Due to its large size, you will probably not be able to rinse a watermelon under water in the sink. Instead, wash it with a wet cloth or paper towel. Be sure also to wash surfaces that have come into contact with the unwashed melon, such as hands and cutting boards.
Depending upon the size you desire, there are many ways to cut a watermelon. The ﬂesh can be sliced, cubed, or scooped into balls. Watermelon is delicious to eat as is, but it also makes a delightful addition to a fruit salad. In addition, jam, sorbet, and juice are some nutritious and delicious things you can make with watermelon. Moreover, while many people are accustomed to eating only the juicy ﬂesh, both the seeds and the rind are also edible.
Quick Serving Ideas for Watermelons
- Watermelon can be eaten on its own, used in fruit salads, or juiced.
- Freeze puréed watermelon in ice cube trays. Once frozen, gently blend in a food processor to create a frozen granita dessert treat.
- In Asian countries, roasted watermelon seeds are either seasoned and eaten as a snack food or ground up into cereal and used to make bread.
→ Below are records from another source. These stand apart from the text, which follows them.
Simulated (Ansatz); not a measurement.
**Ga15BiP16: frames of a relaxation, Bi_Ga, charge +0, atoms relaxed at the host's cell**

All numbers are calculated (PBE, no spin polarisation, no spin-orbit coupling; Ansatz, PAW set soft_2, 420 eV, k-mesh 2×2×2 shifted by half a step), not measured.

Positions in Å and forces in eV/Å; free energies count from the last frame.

- A featured item of southern American cooking, the rind of watermelon can be marinated, pickled, or candied.
- Purée watermelon, cantaloupe, and kiwifruit together. Swirl in a little plain yogurt, and serve as a refreshing cold soup.
Since melons, in general, are among the foods on which pesticide residues have been most frequently found, we recommend buying organically grown melons.